| I find it amusing that here in Germany, we have that for years: http://www.gesetze-im-internet.de/ All laws are available in XML, HTML, PDF, etc. The site also provides an RSS feed. In addition, some enthusiasts regularily download stuff from there and apply those to a Git repository: https://github.com/bundestag/gesetze That way, this repository contains not only the current laws, but also the history of how the laws developed! For the Git repository, the XML version is not used directly, but converted to markdown. This produces very readable diffs: https://github.com/bundestag/gesetze/commit/f90e8fc8eb20f081... Wouldn't it be cool if we could finally manage our laws of filing pull requests? |
http://www.legislation.gov.uk/developer/formats/
XML, HTML, RDF/XML for everything, as well as browsable online (often with original source PDFs of the printed laws), with both online and RDF/XML representations showing all alterations to the law (with date, cross-reference to the Act that made the amendment, etc.).

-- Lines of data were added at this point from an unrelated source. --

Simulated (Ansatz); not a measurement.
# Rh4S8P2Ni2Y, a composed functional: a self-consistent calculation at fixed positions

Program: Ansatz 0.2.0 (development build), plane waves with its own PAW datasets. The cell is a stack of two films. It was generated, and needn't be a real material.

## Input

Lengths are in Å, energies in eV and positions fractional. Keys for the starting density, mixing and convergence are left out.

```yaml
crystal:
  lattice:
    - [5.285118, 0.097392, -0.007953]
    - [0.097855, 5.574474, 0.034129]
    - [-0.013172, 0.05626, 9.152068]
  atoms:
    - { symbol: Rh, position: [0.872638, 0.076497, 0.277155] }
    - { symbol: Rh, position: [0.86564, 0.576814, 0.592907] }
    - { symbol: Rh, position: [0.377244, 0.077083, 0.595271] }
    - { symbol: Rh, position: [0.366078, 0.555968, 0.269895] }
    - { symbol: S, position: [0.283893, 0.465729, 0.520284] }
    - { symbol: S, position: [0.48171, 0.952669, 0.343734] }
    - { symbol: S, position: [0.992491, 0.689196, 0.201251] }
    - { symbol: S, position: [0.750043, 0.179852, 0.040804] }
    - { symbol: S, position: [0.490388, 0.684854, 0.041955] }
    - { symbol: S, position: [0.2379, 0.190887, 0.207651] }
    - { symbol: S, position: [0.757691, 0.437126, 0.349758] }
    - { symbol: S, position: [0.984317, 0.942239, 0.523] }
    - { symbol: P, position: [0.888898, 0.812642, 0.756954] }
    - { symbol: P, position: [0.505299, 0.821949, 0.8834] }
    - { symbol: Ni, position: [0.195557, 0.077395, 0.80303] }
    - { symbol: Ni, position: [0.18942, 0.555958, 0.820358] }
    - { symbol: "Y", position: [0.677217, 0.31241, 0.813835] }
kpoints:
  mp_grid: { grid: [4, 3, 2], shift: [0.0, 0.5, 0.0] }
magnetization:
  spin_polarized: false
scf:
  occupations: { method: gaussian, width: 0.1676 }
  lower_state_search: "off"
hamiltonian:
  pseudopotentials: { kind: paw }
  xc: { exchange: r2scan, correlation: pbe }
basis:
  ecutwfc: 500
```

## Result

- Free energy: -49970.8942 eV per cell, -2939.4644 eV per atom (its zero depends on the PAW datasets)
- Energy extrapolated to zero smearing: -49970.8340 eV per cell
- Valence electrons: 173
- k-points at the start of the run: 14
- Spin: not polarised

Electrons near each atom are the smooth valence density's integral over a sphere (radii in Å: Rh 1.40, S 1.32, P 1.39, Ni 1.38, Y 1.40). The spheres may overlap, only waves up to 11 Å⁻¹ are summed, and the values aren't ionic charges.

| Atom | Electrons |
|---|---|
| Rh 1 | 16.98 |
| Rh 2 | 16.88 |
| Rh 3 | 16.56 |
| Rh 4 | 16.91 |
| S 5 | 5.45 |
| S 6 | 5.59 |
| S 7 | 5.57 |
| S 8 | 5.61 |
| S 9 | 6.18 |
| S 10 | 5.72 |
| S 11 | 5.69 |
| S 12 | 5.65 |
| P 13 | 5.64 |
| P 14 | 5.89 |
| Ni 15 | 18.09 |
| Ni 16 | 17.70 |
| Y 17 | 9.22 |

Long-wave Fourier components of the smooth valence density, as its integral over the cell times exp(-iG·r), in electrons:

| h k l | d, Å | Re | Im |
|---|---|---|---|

The website is one of the big success stories of RDF, IMO, as it is all based around a model of the laws in RDF, with everything else just being varying serializations thereof. It also allows the website to show what has been amended — no need for dumping stuff to GitHub and then diffing it! (e.g., see the annotation on 28(1)c in http://www.legislation.gov.uk/ukpga/1998/29/part/IV)
That all said, there tends to be a delay between the PDF being uploaded and everything being marked up and entered into the RDF database (see the "new legislation" on the home page).